I’m only an armchair expert on Erlang. But, having looked into it repeatedly for a couple decades, my take-away is the “Let it crash” slogan is good. But, also presented a bit out of context. Or, at least assuming context that most people don’t have.
Erlang is used in situations involving a zillion incoming requests. If an individual request fails… Maybe it was important. Maybe it wasn’t. If it was important, it’s expected they’ll try again. What’s most important is that the rest of the requests are not interrupted.
What makes Erlang different is that it is natural and trivial to be able to shut down an individual request on the event of an error without worrying about putting any other part of the system into a bad state.

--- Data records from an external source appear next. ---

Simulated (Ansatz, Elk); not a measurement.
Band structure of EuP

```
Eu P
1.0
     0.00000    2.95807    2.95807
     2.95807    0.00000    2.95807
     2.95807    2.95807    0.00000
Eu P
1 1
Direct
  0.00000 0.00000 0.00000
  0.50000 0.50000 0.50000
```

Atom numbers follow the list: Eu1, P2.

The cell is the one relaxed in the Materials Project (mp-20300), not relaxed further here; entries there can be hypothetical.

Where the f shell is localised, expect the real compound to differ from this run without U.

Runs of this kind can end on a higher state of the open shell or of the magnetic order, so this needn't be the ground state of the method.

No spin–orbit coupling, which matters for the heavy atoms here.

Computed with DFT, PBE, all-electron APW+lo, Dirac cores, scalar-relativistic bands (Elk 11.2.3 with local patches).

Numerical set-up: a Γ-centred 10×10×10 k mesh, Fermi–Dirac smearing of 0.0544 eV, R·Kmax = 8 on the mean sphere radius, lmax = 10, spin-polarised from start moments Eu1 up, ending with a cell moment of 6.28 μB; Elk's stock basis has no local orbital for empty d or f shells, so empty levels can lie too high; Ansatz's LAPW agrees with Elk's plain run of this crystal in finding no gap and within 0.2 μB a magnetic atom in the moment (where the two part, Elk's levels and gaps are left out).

You can pull this off in other languages via careful attention to the details of your request-handling code. But, the creators of the Erlang language and foundational frameworks have set their users up for success via careful attention to the design of the system as a whole.
That’s great in the contexts in which Erlang is used. But, in the context of a Java desktop app like Open Office, it’s more like saying “Let it throw”. “It” being some user action. And, the slogan being to have a language and framework with such robust exception handling built-in that error handling becomes trivial and nearly invisible.
> You can pull this off in other languages via careful attention to the details of your request-handling code. But, the creators of the Erlang language and foundational frameworks have set their users up for success via careful attention to the design of the system as a whole.
+10. So many people miss this very important point. If you have lots of mutable shared state, or can accidentally leak such into your actor code then the whole actor/supervision tree thing falls over very easily... because you can't just restart any actor without worrying about the rest of the system.
I think this is a large (but not the only[0]) part of why actors/supervisors haven't really caught on anywhere outside of Erlang, even for problem spaces where they would be suitable.
[0] I personally feel the model is very hard to reason about compared to threaded/blocking straight-line code using e.g. structured concurrency, but that may just be a me thing.
Let it crash, so that if something goes wrong, it does not do so silently.
Let it crash, because a relevant manager will detect it, report it, clean it up, and restart it, without you having to write a line of code for that.
Let it crash as soon as possible, so that any problem (like a crash loop) is readily visible. It's very easy to replace arbitrary bits of Erlang code in a running system, without affecting the rest of it. "Fix it in prod" is better than "miss it in prod", especially when you cannot stop the prod ever.